Water compact is a voluntary agreement
Senate President Sen. Debby Barrett, R-Dillon, is right when she says (Hungry Horse News, Feb. 24) that proponents of the Flathead water compact have asked the legislature not to amend the negotiated agreement and to ratify it as is. But she is dead wrong in claiming that this request constitutes “an insult to the constitutional role of the legislature.”
The 1979 Legislature formed the Reserved Water Rights Compact Commission because it recognized that in attempting to adjudicate all the water rights in the state, it was inevitable that federal and tribal claims would come into sharp conflict with the state-based claims of Montana’s farmers, ranchers, businesses and households. And rather than consigning those conflicting claims to endless, costly and divisive litigation, the legislature told the commission to go out, sit at the table with tribes and federal agencies, and come back with negotiated settlements.
What the legislature presumably understood, and Barrett apparently does not, is that a negotiated settlement is a voluntary agreement between two or more parties. Opening up a settlement and changing its terms can only happen if all the parties agree to make it so. It can’t be changed unilaterally by one of those parties. That’s a fact the legislature must face: It can amend the compact if it wants, but if it does, there’s no longer a voluntary agreement. Barrett, and other compact opponents, apparently want the impossible: An agreement that only they will agree to. It’s sort of like one hand clapping.
Barrett claims that “other proposed compacts have not been thrust on …the legislature with such arrogance and disrespect.” The commission has always informed the legislature that if a proposed compact were amended, there would be no guarantee — and certainly no requirement — that the amended settlement would be accepted by the other parties. That is simply reality, and there is nothing arrogant or disrespectful about pointing it out.
Even if it can’t, or shouldn’t, amend the compact, it is important to remember that the legislature has played an active role in its negotiation. Four legislators, including Sen. Barrett, serve on the compact commission and have had ample opportunity to contribute constructively to the settlement. And for the past two years, the Water Policy Interim Committee has conducted numerous hearings on and studies of the compact and made recommendations to the commission for changes that have largely been incorporated into the agreement.
Barrett also claims — and this canard is popular with other opponents — that the Confederated Salish and Kootenai Tribes are “threatening” the state with litigation if the compact is not approved. And indeed, the Tribes will file claims in the Montana Water Court and pursue those claims if compact ratification fails.

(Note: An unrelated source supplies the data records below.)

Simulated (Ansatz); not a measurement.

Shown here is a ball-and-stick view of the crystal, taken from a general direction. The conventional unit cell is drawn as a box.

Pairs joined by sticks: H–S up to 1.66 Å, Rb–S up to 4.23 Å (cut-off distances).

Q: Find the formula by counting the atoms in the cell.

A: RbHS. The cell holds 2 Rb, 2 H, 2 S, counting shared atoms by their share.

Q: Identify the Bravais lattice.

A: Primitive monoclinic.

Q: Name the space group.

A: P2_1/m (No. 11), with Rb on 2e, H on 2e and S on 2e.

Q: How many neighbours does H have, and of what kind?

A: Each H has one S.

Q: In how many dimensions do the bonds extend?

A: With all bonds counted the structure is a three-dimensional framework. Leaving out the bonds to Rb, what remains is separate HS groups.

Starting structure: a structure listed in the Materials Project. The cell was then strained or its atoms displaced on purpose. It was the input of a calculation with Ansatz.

But let’s get this straight: It was the state that invited CSKT to the table in order to avoid the litigation that the Tribes would otherwise, by law, have had to pursue in order to have their water rights adjudicated. The state cannot now walk away from the settlement reached at that table and complain that it is being threatened when, as a result of the failure of negotiations, CSKT resort to the only remedy available to them.
Barrett resents the fact that what she has been presented with is what she thinks is a “take it or leave it” deal. But the irony is that that is apparently exactly what Barrett and other compact opponents intend — arrogantly and disrespectfully — to offer to the Tribes: A compact which they have amended to their liking and which the Tribes are apparently expected to agree to without question or legal recourse.
Sen. Dick Barrett, D-Missoula, represents Senate District 47. He is not related to Sen. Debby Barrett.